Syllabus ChecklistThe purpose of a syllabus is to clearly communicate the instructional road map for the entire course, including all assignments and requirements, how each student can be successful, and guidance on specific expectations and policies (see CETL's Syllabus Checklist). The syllabus is the first chance we have to establish shared value—to engage in a collective and purposeful effort to accomplish learning goals. A good syllabus "…is more than a description of a class and an articulation of faculty expectations; it is an essential building block for a successful learning experience."

But what does that mean? What does that require from the faculty and the students? How do we build it and what should it look like…literally/graphically? A syllabus should be learner centered (What's in it for Me?) and goal oriented (provide Student Learning Outcomes). View it as a contract which both you and your students sign onto.

A good contract protects both sides. It should layout expectations for your students and also indicate what you, as the instructor, will hold yourself accountable for. Be mindful of addressing academic integrity, civility, reasonable accommodations, attendance requirements, and assessment & grading policies.

When you take a look at your syllabus, put yourself in the student's seat. Does it look like a set of rules and expectations? Is it dry or engaging? Does it connect with students and inspire them? Does it sell itself and relate to the rest of the curriculum? What do students look for and have more than just a "right" to know? If you want to engage your students with the content, with the curriculum, with the learning goals, with one another, and with you, then how do you do that?

Keep in mind that the syllabus is the initial point of contact between the instructor and students. It is often the initial point of contact between the student and the course, and even the curriculum and the discipline. It is the first chance you have to establish shared value—to engage in a collective and purposeful effort to accomplish learning goals. How do you enhance that initial contact and sense of value?
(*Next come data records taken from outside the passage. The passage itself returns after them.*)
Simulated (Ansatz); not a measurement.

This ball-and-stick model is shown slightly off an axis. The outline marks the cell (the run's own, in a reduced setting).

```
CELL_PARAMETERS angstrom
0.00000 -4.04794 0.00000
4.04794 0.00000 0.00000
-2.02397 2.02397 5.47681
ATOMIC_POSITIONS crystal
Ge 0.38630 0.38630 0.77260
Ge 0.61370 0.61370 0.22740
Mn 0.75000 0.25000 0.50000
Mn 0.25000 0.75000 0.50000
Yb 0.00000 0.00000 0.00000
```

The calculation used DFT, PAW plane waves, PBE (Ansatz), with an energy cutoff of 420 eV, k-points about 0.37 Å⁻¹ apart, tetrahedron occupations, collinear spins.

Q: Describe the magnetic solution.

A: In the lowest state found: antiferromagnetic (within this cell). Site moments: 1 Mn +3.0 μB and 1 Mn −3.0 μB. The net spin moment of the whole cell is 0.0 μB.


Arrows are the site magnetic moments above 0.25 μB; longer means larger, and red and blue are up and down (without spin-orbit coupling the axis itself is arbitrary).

Use the written word carefully to reveal your commitment to student learning. Discuss the syllabus with students on the first day of class and refer back to it as a guidepost throughout the semester. Take the time to write and talk about:

  • How the course relates to the curriculum
  • How the readings relate to the course and learning goals
  • How the assignments and assessments relate to the student learning outcomes
  • What your student's roles, rights, and responsibilities are
  • What your role, rights, and responsibilities are

As a roadmap to student success, the syllabus should clearly facilitate the accomplishment of the learning outcomes. What are your learning goals/outcomes? Are they clearly articulated? How so? Examples? How do you empower your students to accomplish them? What are your methods and instruments (assessments and assignments)? Examples? How and why did you choose these? Do the students see—in the syllabus and throughout the semester—that the syllabus is a carefully and thoughtfully crafted instrument intended to steer them towards those goals? That the readings, assignments, and activities are intentionally selected to do just that?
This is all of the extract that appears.